Tuesday, November 13, 2012
GNHW member Norm Miner tries out the shooting board. He's left-handed, so he said he would make himself a left-handed shooting board.
This past Saturday I spent several hours demonstrating hand tool techniques at the Portsmouth, NH Woodcraft store as a member of the Guild Of New Hampshire Woodworkers. The Guild is working on holding demonstrations there the 2nd Saturday of each month. Meanwhile, Assistant Manager Fred Chellis, also a GNHW member, was in back running a meeting of the Guild's Windsor Chair Subgroup. He carries on a long family tradition of chairmaking at Little River Windsors. I'll be back at the store on December 8th, noon to 3.
I brought my portable toolbox with a full complement of tools, portable sharpening station, sawbench, sawhorse, bench appliances, and bin of practice lumber. Mark, the store manager, helped me set up one of their workbenches. I had also meant to bring my Queen Anne foot stool as a small example of a finished piece, but forgot to pack it in the van. Next time! I'll also bring my portable workbench as a tool table, because the main bench gets cluttered quickly.

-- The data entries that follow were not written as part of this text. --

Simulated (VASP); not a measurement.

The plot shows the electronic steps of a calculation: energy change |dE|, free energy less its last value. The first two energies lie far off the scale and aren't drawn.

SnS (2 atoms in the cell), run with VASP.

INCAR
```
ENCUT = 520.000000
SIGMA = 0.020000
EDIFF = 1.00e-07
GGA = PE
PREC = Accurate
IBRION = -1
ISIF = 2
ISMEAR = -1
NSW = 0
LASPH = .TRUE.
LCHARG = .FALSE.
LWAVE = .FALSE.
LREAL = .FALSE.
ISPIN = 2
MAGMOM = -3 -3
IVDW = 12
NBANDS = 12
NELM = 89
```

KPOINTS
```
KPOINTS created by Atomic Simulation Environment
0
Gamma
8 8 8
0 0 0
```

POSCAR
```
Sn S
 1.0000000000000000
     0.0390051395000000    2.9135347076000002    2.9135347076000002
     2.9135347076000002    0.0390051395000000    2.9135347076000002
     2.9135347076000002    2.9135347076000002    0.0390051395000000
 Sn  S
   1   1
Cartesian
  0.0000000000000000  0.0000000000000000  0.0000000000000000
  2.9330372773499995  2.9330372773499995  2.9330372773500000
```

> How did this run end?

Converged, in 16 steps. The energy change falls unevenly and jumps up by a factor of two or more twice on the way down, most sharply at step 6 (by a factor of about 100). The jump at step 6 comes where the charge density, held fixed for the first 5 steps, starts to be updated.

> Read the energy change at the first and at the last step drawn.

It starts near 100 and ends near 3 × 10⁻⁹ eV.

I was busy the whole time, from the first question asking how you saw straight, to Norm Miner pictured above trying out a shooting board. I also covered sharpening plane irons, chisels, and saws, and demonstrated various bench and specialty planes, including a quick bit of panel-raising. Several people said they were just developing an interest in learning how to work with hand tools.
Since my goal at demonstrations is always to get people to try out the tools, I oriented the bench so I was working in front of it, rather than on the far side. That encourages people to step up to it when I step aside and offer the tools to them, bringing them into the workspace. That's what really convinces them they can do it.
One of the things I emphasized was that hand tools allow you to work to incredible precision. That's how we got onto the shooting board, when someone asked about planing end grain. I showed them the beautiful fine sheets of pencil-sharpener shavings the plane takes off, then demonstrated the resulting flatness and squareness by standing the board up on its shot end and banging on the bench. The board didn't wobble a bit.
If you're in the area December 8th, stop in and give things a try. I'm happy to demonstrate just about any procedure, from rough to fine work. I also encourage you to consider Guild membership (you don't have to live in New Hampshire). The cost is modest, yet provides access to a wide variety of area woodworkers, an equally wide variety of subgroup activities, and subscriptions to the excellent quarterly Journal.